While already 35 years have lapsed since the fall of the totalitarian, communist regime, there are still places that honour not its victims but perpetrators. One is Námestie Hraničiarov (Square of the Border Guard) in Bratislava’s Petržalka, named after the troops that killed people at the border attempting to flee the country. On the occasion of this year’s anniversary at least a small correction will be made. On Saturday, November 16, a memorial plaque dedicated to the victims of the Border Guard will be installed in the park in the centre of Námestie Hraničiarov.

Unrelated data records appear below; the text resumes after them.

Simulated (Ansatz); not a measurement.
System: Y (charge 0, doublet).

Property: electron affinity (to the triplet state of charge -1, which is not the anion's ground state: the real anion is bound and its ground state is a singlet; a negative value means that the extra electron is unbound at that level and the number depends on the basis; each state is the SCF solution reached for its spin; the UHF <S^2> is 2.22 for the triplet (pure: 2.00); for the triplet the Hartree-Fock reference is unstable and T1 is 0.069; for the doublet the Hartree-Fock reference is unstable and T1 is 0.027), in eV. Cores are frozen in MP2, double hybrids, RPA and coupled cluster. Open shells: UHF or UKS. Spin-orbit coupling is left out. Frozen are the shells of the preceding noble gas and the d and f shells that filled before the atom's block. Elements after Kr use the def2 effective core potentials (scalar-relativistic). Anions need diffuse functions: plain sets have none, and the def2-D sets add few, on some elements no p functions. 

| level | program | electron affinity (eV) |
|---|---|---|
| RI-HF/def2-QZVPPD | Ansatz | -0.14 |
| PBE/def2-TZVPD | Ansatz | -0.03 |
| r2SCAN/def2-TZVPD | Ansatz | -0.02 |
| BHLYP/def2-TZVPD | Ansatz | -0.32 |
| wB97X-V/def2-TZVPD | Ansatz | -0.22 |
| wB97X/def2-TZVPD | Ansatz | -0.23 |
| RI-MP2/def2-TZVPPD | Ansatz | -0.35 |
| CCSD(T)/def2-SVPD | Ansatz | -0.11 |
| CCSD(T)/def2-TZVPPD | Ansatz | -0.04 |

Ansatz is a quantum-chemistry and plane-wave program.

“This memorial is a reminder of a sad period in our history when basic human rights were suppressed and people were punished and killed for violating them,” said Martin Kleibl, project manager of the Cultural Facilities of Petržalka (KZP). “Let this pillar be a warning for future generations so that such events will never happen again.”

The memorial plaque is to commemorate the creation, existence, and especially the victims of the Iron Curtain who perished on the Slovak-Austrian border near Petržalka. They died in the territories of Petržalka, Kopčany and Jarovce, all boroughs of Bratislava today.
Námestie Hraničiarov Square with its park was handed over to the residents on the 30th anniversary of the adoption of the Law on the Protection of State Borders, i.e. on July 11, 1981, said Ľubomír Morbacher, historian of the Institute of Memory of the Nation (ÚPN), when explaining the historical context.
The first part of this law states, among other things: “The protection of the national borders is the duty of every citizen.”
The remnant of the inscription, which was placed on the wall of the substation in 1985, can still be read after almost 50 years.
The square was the first one of the Petržalka housing estate. In 1973, namely on April 3, the foundation stone of the “Petržalka urban sector” was ceremoniously laid there. At that time, the stone was practically set in a green meadow, until at the end of the 1970s, prefabricated buildings, paneláky in Slovak, were constructed around it.
The square was used for various representational purposes, but according to the municipality, it also recalls a dark phase of Petržalka’s history. The Iron Curtain border stretched right alongside it. People yearning for freedom were often detained, injured and even killed when trying to cross the Iron Curtain. After the fall of the communist regime in 1989, the Iron Curtain was removed, but to this day the square retains its name after the border guards.
In 2024, the park in the square’s centre was officially named Victims of the Border Guards Park.
The commemorative event on November 16 is part of the international Festival of Freedom throughout Bratislava, taking place on the 35th anniversary of the Velvet Revolution.